Multivariate Gaussian

\[\begin{equation} p(\mathbf{x}) = \frac{1}{\sqrt{(2 \pi)^D |\Sigma|}} \exp \left \{ - \frac{1}{2} (\mathbf{x} - \boldsymbol{\mu})^T \Sigma^{-1} (\mathbf{x} - \boldsymbol{\mu}) \right \} \end{equation}\]

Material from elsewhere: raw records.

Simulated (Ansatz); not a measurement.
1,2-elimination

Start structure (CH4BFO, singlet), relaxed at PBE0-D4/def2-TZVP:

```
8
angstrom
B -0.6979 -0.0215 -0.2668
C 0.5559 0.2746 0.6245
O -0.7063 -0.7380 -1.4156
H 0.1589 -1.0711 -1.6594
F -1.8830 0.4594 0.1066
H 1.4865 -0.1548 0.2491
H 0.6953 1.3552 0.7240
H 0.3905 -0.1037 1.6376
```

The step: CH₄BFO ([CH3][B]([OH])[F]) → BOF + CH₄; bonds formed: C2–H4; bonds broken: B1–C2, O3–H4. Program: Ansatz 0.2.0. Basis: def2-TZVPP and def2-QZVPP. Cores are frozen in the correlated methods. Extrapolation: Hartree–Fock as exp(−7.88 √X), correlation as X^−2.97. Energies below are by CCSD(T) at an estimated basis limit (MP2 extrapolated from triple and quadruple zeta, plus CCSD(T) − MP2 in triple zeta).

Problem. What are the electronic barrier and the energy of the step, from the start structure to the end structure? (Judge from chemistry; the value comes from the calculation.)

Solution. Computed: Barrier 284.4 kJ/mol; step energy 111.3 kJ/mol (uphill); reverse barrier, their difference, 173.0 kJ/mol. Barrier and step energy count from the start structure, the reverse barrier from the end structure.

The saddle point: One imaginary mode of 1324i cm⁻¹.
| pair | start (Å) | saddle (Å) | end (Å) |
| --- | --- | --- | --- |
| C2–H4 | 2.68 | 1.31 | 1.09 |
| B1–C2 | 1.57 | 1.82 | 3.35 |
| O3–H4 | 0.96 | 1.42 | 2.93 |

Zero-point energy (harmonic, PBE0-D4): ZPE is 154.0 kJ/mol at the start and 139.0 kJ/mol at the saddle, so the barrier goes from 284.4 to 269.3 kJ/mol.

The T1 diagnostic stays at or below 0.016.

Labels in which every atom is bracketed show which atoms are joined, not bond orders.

If in terms of precision ($\Lambda$):

\[\begin{equation} p(\mathbf{x}) = (2\pi)^{-\frac{D}{2}} |\Lambda|^{\frac{1}{2}} \exp \left \{ - \frac{1}{2} (\mathbf{x} - \boldsymbol{\mu})^T \Lambda(\mathbf{x} - \boldsymbol{\mu}) \right \} \end{equation}\]

Conditional distributions

Given

\[\begin{align} \mathbf{x} &= \begin{bmatrix} \mathbf{x}_a \\ \mathbf{x}_b \end{bmatrix} \\ \boldsymbol{\mu} &= \begin{bmatrix} \boldsymbol{\mu}_a \\ \boldsymbol{\mu}_b \end{bmatrix} \\ \Sigma &= \begin{bmatrix} \Sigma_{aa} & \Sigma_{ab} \\ \Sigma_{ba} & \Sigma_{bb} \end{bmatrix} \\ \Lambda &= \begin{bmatrix} \Lambda_{aa} & \Lambda_{ab} \\ \Lambda_{ba} & \Lambda_{bb} \end{bmatrix} = \Sigma^{-1} \\ \end{align}\]

Note, $\Sigma$ is the covariance matrix and $\Lambda$ is its inverse, called the precision matrix. Also note that the partitioned matrices of $\Sigma$ and $\Lambda$ are note inverse of each other, i.e. $\Sigma_{ij} \ne \Lambda_{ij}^{-1}$.

After some algebra, the conditional mean and variance expressed in terms of partitioned precision matrices:

\[\begin{align} \boldsymbol{\mu}_{a|b} &= \boldsymbol{\mu}_a - \Lambda_{aa}^{-1} \Lambda_{ab} (\mathbf{x}_b - \boldsymbol{\mu}_b) \\ \Sigma_{a|b} &= \Lambda_{aa}^{-1} \\ \end{align}\]

Alternatively, these can be also expressed in terms of partitioned covariance matrices, which is a bit more complex for $\Sigma_{a|b}$:

\[\begin{align} \boldsymbol{\mu}_{a|b} &= \boldsymbol{\mu}_a + \Sigma_{ab} \Sigma_{bb}^{-1} (\mathbf{x}_b - \boldsymbol{\mu}_b) \\ \Sigma_{a|b} &= \Sigma_{aa} - \Sigma_{ab} \Sigma_{aa}^{-1} \Sigma_{ba} \end{align}\]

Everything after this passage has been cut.